Off to my right, near the fire track, where the path takes an even gentler route, I could see a mixed flock of Spotted Doves and Crested Pigeons circling some Almond Trees still in blossom. The birds settled in the branches and I managed to get a long shot. The contrasting shapes and colours of the blossom, sky and birds made for an interesting image.
I was exploring Randall Park Reserve, which is part of the Mitcham Trails complex - a series of walking, bike riding and conservation areas in the foothills. There are approximately 40 kms of shared-use tracks in 4 different zones, all cared for by the City of Mitcham. Randall Park is in Zone 1. Signs at trailheads indicate the degrees of difficulty and whether a particular trail is to be shared by hikers, bikers or both.
As my easy walk alongside the creek 'petered out' I took a more rugged and steeper trail called the Randall Cross Over, which winds past an old quarry. Cicadas chirping and birdsong accompanied my walk and I searched the scrub for the vocalists. I did not spot any cicadas but there were some grasshoppers in the long grass and hiding amongst the shrubs and on the bark of trees. Numerous species of locusts and grasshoppers are found in this area and these appear to be Bark-mimicking Grasshoppers.
Near the old quarry, there is a narrow track called Kay's Trail, which is marked as a walking-only path. It cuts across the hillside and ends at a fire break trail, which leads back to my starting position. The rugged nature of this path makes it ideal for encountering wildlife as well as providing some spectacular views of the city and coastal plain.
There are Miner Birds, Adelaide Rosellas, Magpies and tiny Silvereyes in the trees but it is a Black-faced Cuckoo Shrike that caught my attention. Perched on a dead limb with the blue sky in the background, it made for an ideal wildlife image.

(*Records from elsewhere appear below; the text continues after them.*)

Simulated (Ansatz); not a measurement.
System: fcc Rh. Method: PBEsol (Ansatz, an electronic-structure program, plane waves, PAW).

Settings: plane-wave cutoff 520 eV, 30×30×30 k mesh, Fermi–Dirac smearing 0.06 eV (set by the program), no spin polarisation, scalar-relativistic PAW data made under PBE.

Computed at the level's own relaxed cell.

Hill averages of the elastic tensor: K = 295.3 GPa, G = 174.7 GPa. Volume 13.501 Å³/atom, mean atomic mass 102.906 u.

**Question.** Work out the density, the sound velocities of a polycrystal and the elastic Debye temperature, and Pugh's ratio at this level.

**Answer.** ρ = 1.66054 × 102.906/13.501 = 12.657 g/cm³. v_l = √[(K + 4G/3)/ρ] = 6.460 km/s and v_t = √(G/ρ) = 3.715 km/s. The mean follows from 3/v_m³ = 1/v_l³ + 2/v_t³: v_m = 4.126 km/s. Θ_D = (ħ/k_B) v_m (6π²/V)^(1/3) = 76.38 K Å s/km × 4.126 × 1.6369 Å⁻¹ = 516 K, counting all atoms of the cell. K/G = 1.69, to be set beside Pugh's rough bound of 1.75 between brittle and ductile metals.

Kay's Trail exits onto the broad fire track which sweeps back down the hillside. It is easy walking and there are plenty of panoramic views, native plants and animals to keep one interested. Rustling undergrowth suggests reptiles, small birds or even an Echidna, which other walkers have told me are not uncommon in this area. I kept a sharp lookout for Shingleback, Bearded Dragon and Bluetongue lizards and even the possibility of a snake but today no reptiles 'come out to play' and my final images were of a Red Wattle Bird and a beautiful Meadow Argus butterfly.